Finance solutions for nature: Pathways to returns and outcomes

| Report

The landscape of nature finance is growing, but complex. Nature is rapidly emerging as a strategic investment frontier and more institutional capital is flowing into new business models and projects. Yet the underlying complexity remains: nature-related data is fragmented, ecosystem outcomes are hard to price, financial markets are only just starting to embed nature into decision-making frameworks, and the links between climate and nature finance are nascent. This is compounded by varying advice on a growing universe of finance solutions.

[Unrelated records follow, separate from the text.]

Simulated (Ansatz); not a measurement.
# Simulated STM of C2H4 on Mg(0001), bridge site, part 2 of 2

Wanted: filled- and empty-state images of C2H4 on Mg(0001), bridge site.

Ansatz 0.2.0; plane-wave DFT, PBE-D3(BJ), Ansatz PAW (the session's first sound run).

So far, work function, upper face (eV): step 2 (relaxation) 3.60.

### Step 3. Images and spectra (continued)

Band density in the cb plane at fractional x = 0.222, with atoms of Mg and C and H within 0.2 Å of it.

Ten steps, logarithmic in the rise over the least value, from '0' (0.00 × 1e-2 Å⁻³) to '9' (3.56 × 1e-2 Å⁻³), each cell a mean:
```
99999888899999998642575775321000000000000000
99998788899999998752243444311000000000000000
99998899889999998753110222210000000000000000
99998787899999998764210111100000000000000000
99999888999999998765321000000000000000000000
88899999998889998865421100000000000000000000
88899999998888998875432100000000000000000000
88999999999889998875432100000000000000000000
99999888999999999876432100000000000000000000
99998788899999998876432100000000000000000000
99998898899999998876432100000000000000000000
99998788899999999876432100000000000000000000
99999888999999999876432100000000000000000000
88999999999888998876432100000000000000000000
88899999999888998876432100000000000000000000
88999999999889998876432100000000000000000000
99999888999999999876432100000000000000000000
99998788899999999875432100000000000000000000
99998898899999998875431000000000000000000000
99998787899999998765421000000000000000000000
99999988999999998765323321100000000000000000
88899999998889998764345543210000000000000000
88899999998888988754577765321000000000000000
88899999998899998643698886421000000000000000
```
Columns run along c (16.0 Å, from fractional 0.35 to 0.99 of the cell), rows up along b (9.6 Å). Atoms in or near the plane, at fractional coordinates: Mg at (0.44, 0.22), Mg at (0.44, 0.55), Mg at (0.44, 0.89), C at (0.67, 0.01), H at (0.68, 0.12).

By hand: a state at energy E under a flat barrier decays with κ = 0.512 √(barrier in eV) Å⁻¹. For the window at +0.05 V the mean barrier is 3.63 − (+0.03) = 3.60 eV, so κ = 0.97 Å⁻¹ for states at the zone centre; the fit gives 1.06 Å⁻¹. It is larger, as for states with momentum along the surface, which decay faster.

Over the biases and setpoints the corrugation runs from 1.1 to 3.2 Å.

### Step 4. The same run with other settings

This report consolidates available guidance into 37 financial solutions to mobilize capital for nature. These include financial instruments, funds and facilities, enabling mechanisms, and fiscal and regulatory measures. Some operate at the scale and familiarity required by institutional investors, while others are still early-stage or need catalytic funding to achieve scale.

Ten priority financial solutions can be considered for their ability to deliver nature outcomesat sufficient scale, with investable returns:

  1. Sustainability-linked bonds (SLBs): Commercial bonds tying coupon rates to nature-related targets for corporates or governments. To scale up, SLBs need stronger triggers, clearer metrics, and closer alignment between issuers and investors.
  2. Thematic (or use-of-proceeds) bonds: Bonds with proceeds earmarked for nature projects. Scaling up requires clearer guidance and aggregation to improve outcomes for issuers and investors.
  3. Sustainability-linked loans (SLLs): Flexible debt, linking interest rates to nature-related targets. SLLs need simpler verification, standardized metrics, and stronger triggers to drive nature-positive lending.
  4. Thematic (or use-of-proceeds) loans: Loans for specific nature-related projects. Greater clarity on taxonomies and aggregation is needed to enhance capital flows.
  5. Impact funds: Funds investing in nature-positive outcomes, often accepting higher risk or longer pathways to returns. Scaling up requires a stronger pipeline of investable projects and better governance.
  6. Natural asset companies (NACs): Publicly and privately listed companies that convert the full economic value of nature into financial flows via equity models. NACs hold significant potential but need more transactions for price discovery and replicable investment blueprints.
  7. Environmental credits: Tradable certificates for verified environmental benefits, used in compliance or voluntary markets. Scaling up needs integrity principles, unified standards, and stronger local community engagement.
  8. Debt-for-nature swaps (DNS): Mechanisms to restructure sovereign debt in exchange for conservation or restoration commitments, with investable components including bonds and loans. DNS need better governance and standardization, plus an expanded pipeline of eligible debt to deliver conservation funding.
  9. Payments for ecosystem services (PES): Contracts rewarding conservation for specific ecosystem services, driven by the public sector. Private sector schemes require longer contracts, aggregation, and supply chain integration to scale up.
  10. Internal nature pricing (INP): Unexplored, voluntary shadow pricing, or fee-based tools to incentivize nature-positive performance in companies or across investment portfolios, similar to internal carbon pricing (ICP).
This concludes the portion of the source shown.